Beauty may be subjective, but there are some factors we can all agree on. Get inspired by these designer ideas to create a cosy and eye-pleasing bedroom.
What is it about Leonardo da Vinci’s Mona Lisa that makes it the iconic portrait that we know it as today? Some may point to her enigmatic smile, the detailed background, the possibility of it being a self-portrait, or even the array of time-worn details that add to its mystique. When art experts attempt to quantify the reasons that the Mona Lisa is so endearing and prevalent, we arrive at a set of factors that could not possibly have been known to even the original Renaissance man himself.
Even the grandmasters of the past could not have accurately predicted the outcome of every artistic endeavour, and yet the presentations that we appreciate as masterpieces today could not have been drafted without the necessary know-how and some form of forethought. To enable you to create your own masterpiece, we cut through the fog of various materials, styles, and other decorative options available, and summarized our top designer tips for creating truly striking bedrooms.
Space being the luxury that it is in urban homes, bedrooms with en-suite bathrooms get a dose of extravagance from an open layout. Removing the walls between the bedroom and the en-suite bathroom makes the space larger – and paradoxically, more intimate. In tight quarters, opaque brick walls could be replaced with transparent or semi-transparent glass curtain walls to keep the bedroom dry. With adequate space, visual segregation could be achieved with bathroom fittings installed slightly higher to rest on a raised platform or with subtle transitions in architectural finishes.

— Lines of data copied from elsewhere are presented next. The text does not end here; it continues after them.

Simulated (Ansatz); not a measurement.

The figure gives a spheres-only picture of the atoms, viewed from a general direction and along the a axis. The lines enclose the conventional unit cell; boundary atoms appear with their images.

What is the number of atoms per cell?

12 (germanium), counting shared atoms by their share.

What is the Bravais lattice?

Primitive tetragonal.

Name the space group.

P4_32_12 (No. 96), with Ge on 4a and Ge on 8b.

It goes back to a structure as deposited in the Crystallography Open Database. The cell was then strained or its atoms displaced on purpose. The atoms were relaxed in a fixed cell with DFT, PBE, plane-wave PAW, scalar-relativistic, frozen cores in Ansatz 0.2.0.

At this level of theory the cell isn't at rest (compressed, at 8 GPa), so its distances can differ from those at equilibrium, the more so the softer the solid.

Ecological consciousness is apparently back in favour, resulting in a resurgence of natural materials dominating interior spaces. Even laminates mimicking stone or wood are useful for evoking a rustic or country ambiance – though for the sake of authenticity we highly recommend building up a thin façade of natural materials over existing walls.
Where complex patterns and classical decorative elements may be overly imposing, consider less robust patterns or geometry in simple forms instead. Simple patterns and geometric shapes take up less visual weight, making small bedrooms seem larger, complementing modern and minimalist interiors.
Instead of opting for opaque cabinetry with glossy or matte doors, which add weight to the space, showcase your clothing and maximise the spatial potential of your bedroom with transparent wardrobe doors. If your wardrobe choices result in haphazard bursts of colour, you can always tone down the effect of your collection by using slightly opaque wardrobe doors with a reflective sheen to reduce the visual impact of your garments’ colours.
Aside from the widely understood fact that mirrors expand the perceived space, reflective materials such as mirrored glass or polished metal cut in simple lines or shapes serve to highlight transitions with a greater degree of elegance. When utilised in measured doses in conjunction with lighting fixtures, reflective accents cast an additional glow of redirected light to complement modern interiors.
For some, lighting of the warm white variety does more for a cosy atmosphere than cool white. While the latter is appropriate for a clean and breezy interior, the soft yellow glow of the former is reminiscent of candlelight or natural light at dusk and dawn – and is consequently more conducive for relaxation. Mix fixtures with cool white and warm white bulbs together for a little extra glitter and glam, or go completely warm white for a softly lit den.
There are few sensations as comforting as bare toes buried in deep fabrics. Incorporate thick drapery and deep-pile carpeting into a bedroom of any size to increase the depth of your furnishings and to make for a cosier space. To add more depth and push the comfort factor all the way to the top, alternate between layers of silky and fluffy textures with fabrics composed of differing materials and thread counts.